I’m not generally a fan of management books, maybe because I’m not a manager. So it’s probably just as well that I didn’t realize that *The Flaw of Averages*, by Sam Savage, was a management book before I started reading it. The highest praise I can give it is that I *finished* reading it — all the way through — which is something I don’t think I’ve ever done with a management book. Savage is a clear and gifted writer, which helps, and I’m interested in the subject matter, which also helps.

But there was something else which kept me reading: I was waiting for the other shoe to drop, and it never did. The basic thesis of *The Flaw of Averages* is not only true but mathematically provable: when you’re dealing with probability distributions rather than certainties, you can find yourself making all manner of horrible and costly errors if you try to boil those probability distributions down to a single number like an average. Instead, contemporary software, much of it based on Savage’s own research and development, allows you to create and manipulate those distributions directly, with much more useful results.

Savage advocates that companies create a new position, the Chief Probability Officer, charged with coordinating the institutional knowledge about probability distributions. He writes, in what might be the nub of the whole book:

Managers at many levels are just bursting with probabilistic knowledge, which if properly channeled can be put to good use.

Of course, the question of how to put the knowledge of lower-level managers to good use is not a question confined to probability distributions: really, it’s the central question of all management theory. But substantially all of this book deals with the question of how best to deal with probability distributions; there’s nothing at all on how to smell them to see if they make any sense, or how to judge how accurate they are.

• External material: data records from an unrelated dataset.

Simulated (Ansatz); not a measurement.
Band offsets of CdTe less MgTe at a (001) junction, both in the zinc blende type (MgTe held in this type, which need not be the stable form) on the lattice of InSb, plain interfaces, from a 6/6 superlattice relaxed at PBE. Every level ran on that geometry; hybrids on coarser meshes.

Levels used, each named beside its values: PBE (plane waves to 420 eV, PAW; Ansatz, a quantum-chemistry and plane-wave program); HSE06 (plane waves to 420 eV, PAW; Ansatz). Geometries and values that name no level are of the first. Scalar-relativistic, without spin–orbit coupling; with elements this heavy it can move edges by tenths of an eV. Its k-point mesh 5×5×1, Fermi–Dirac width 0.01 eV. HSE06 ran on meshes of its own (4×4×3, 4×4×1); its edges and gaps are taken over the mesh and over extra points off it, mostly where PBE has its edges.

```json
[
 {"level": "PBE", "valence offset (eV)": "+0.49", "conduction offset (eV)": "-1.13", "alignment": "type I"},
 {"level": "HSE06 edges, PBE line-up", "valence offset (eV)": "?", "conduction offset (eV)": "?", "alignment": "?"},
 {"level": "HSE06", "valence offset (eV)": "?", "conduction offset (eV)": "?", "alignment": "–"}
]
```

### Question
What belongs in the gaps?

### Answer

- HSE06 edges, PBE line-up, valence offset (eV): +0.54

Most startlingly of all, there’s no discussion of what probability *is*. One of my favorite parts of Riccardo Rebonato’s magnificent book *Plight of the Fortune Tellers* is chapter 3, “thinking about probabilities”. He makes the hugely important distinction: on the one hand there’s *frequentist* probability, where you can run the same experiment thousands of times to see what different results occur. On the other hand there’s *subjective* probability: if I ask what the probability is that oil will hit $100 per barrel in the next five years, you can’t do that.

Many people, Savage included, love to run Monte Carlo simulations in order to try to reduce subjective probability to frequentist probability, but there’s a category error going on whenever that happens, which is one reason that financial instruments designed by running Monte Carlo simulations blew up so spectacularly during this financial crisis. Monte Carlo simulations are very bad at showing the risk of something unprecedented happening, but as Nassim Taleb loves to point out, it’s the unprecedented events — the black swans — which tend to be crucially important.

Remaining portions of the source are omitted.